I didn't want to know.. gawd I wish I didn't read all that..
You know, my biggest problem is my insecurity. I never want to go back into that room again unless I'm ready and you're ready. It's still pretty much half of her room from the looks of it.
I never want to know about the past. I don't want to be dragged down by the past. I only want to look toward the future and somehow try to make everything seem better.
Maybe you thought letting me know your thoughts and feelings from the past would be good. Well you thought wrong. You've changed since then and all I gathered from your blog was insecurity.
I didn't want to know...
I even wonder if your nick was meant for me, or her.
If only I had read this thing before I got together with you. Now that I know, relationships seem bothersome to you. I would be someone extremely bothersome to you because of my insecurities. Should I make like a robot and bury all my bad feelings inside and continue the way everything is until I explode?
You just want a simple life. And here I come to complicate things. Oh shit, I feel so horrible now.
You can't forget her..
I was wrong for not telling you what I told Roger, but I've already explained why. I know you couldn't help, and you were already laden down with so many problems in your life that I could not bear to add on to it. I know you don't like the feeling of having other people knowing things that you do not know, but have you considered my feelings? Have you stood in my shoes?

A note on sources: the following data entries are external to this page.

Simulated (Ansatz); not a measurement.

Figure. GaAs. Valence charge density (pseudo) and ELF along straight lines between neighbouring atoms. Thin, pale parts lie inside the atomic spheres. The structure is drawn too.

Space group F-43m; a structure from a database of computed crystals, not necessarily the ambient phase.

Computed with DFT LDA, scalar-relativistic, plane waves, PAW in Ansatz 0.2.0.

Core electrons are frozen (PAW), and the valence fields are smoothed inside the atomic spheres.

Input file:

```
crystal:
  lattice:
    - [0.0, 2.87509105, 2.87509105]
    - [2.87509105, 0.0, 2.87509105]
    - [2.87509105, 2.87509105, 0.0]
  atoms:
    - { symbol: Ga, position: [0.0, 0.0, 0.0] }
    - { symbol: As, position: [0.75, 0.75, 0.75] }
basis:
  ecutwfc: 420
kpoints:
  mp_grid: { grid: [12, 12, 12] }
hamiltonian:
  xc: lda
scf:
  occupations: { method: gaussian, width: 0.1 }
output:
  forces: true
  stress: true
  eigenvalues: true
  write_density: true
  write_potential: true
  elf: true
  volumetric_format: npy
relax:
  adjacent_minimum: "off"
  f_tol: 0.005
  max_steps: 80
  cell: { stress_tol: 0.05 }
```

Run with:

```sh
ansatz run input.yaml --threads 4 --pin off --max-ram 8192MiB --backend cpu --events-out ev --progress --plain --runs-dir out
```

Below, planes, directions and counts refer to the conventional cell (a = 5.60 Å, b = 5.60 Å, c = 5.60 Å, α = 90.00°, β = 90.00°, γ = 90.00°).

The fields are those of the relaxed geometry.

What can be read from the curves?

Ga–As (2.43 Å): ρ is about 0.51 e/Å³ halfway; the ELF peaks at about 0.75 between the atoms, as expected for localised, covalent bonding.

Why is it that I put on a smiling face everyday even when I feel like tearing my heart out inside? Why is it that I look as if I am carefree all the time, with no problems at all? Why is it that I try to organize outings and gatherings all the time? Why am I always the one to appease?
Don't I have problems of my own? Don't I have a heart, don't I bleed too when my skin is punctured? Do I look like a robot to you?
I don't talk much about my problems because I know I am the only one who can solve them. There is absolutely no use to lament because that is not going to help at all.
I know I am horrible by making you sad in the second week of our relationship. Even after explaining why. Even after giving a perfectly good reason. We could've had a talk about this to clear things up between us instead of guilt-tripping each other.
Now I feel so horrible that I can't sleep. Perhaps we were both in a bad mood.
I love you too much to lose you, Kenny.